Impulse Buying

As we approach the holiday gifting season, exploring the concept of impulse buying might be helpful. Impulse buying involves unplanned, quick decision-making to immediately acquire a product without regard to thoughtful and deliberate consideration, occurring when exposed to arousing and irresistible stimuli. Online shopping, in particular, is designed to tap into the tendency to purchase goods that we don’t need. For example, 61% of shoppers buy one to three off-list items when shopping.

Often, research on impulse buying is approached in several ways, such as through self-control, self-regulation, and guilt and shame. Yet, there are limits to self-control or self-regulation when faced with strong temptations. Individuals who practice mindfulness have

(a) effective emotion regulation,

(b) enhanced cognitive ability, both in awareness and attention, and

(c) reduced impulse-buying behavior.

Instead of frequent emotional distractions, cognitive ability, and emotion regulation are developed through sustaining attention and awareness skills. These skills help one stay focused on rational goals amid complex environments yet with openness and awareness of multiple alternatives. If individuals are not mindful, they are weak in self-regulation, and marketing stimuli can easily lead them to succumb to the craving to buy, own, and consume products or engage in impulse buying.

Mindful Consumption

Mindful consumption can be effectively cultivated via mindfulness; that is, changes in consumers’ rational decision-making process can be promoted by developing mindfulness. Awareness, a key element of mindfulness, helps lessen automatic buying and unconscious choices. Mindfulness increases the ability to be intentional in awareness and attention at the present moment. Then, it enables him/her to become more ready to accept new ways of perceiving the world. It also elevates decision-making and strengthens cognitive, emotion regulation, and self-regulation.

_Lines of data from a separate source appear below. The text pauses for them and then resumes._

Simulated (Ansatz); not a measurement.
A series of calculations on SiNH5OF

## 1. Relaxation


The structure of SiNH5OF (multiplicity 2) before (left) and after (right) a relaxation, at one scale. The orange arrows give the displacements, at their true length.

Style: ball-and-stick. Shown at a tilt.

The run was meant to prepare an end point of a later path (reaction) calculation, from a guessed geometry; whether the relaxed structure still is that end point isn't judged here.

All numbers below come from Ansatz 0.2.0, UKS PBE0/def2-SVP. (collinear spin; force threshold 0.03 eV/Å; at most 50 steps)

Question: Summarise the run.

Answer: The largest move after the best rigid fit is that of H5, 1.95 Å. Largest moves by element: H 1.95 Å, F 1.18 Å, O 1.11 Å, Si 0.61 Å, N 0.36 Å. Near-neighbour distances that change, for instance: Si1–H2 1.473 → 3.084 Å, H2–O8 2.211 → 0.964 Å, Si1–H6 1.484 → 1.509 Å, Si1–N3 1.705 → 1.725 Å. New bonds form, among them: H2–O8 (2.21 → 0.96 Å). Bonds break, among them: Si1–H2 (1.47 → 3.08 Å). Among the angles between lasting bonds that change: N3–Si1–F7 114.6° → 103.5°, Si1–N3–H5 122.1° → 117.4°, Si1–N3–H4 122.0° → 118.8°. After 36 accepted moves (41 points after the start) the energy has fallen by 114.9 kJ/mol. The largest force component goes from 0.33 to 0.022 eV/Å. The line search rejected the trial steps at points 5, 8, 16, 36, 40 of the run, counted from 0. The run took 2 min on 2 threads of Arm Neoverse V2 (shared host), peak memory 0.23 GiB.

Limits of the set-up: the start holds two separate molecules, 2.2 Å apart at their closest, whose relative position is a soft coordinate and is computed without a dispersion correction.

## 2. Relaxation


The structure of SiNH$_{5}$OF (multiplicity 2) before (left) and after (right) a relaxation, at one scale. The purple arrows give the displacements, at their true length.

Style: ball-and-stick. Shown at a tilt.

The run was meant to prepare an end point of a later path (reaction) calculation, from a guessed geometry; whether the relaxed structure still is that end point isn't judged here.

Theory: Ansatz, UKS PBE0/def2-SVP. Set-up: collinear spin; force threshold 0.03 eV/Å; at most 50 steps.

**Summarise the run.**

Mindful Consumption Education for College Students

Consistent mindful training can increase cognitive ability, emotion regulation, and self-regulation. With increased mindfulness, an individual is more likely to decrease impulse buying. The challenge lies in developing an effective mindful consumption program for college students to integrate into a curriculum, with classroom and outside-classroom activities that promote mindfulness. A recent study of college students integrating a mindfulness program into a marketing curriculum showed these benefits:

(a) Enhanced quality of their awareness, which strengthens self-observation skills and critical reflection.

(b) Enabled the students to be aware of trigger cues, such as stimuli that induce consumption behaviors

(c) Developed self-regulation in both daily life and consumption behaviors.

(d) Learning about the mechanism and salience of marketing stimuli through direct experiences in coping with impulse buying

For educators, when designing pedagogy, the researchers in this study recommended that mindfulness be incorporated into courses that focus on behavioral changes, particularly young adult consumers. This is because its mechanism helps enhance the awareness or the efficacy of critical reflection and develop self-regulation, which is vital to constraining familiar habits.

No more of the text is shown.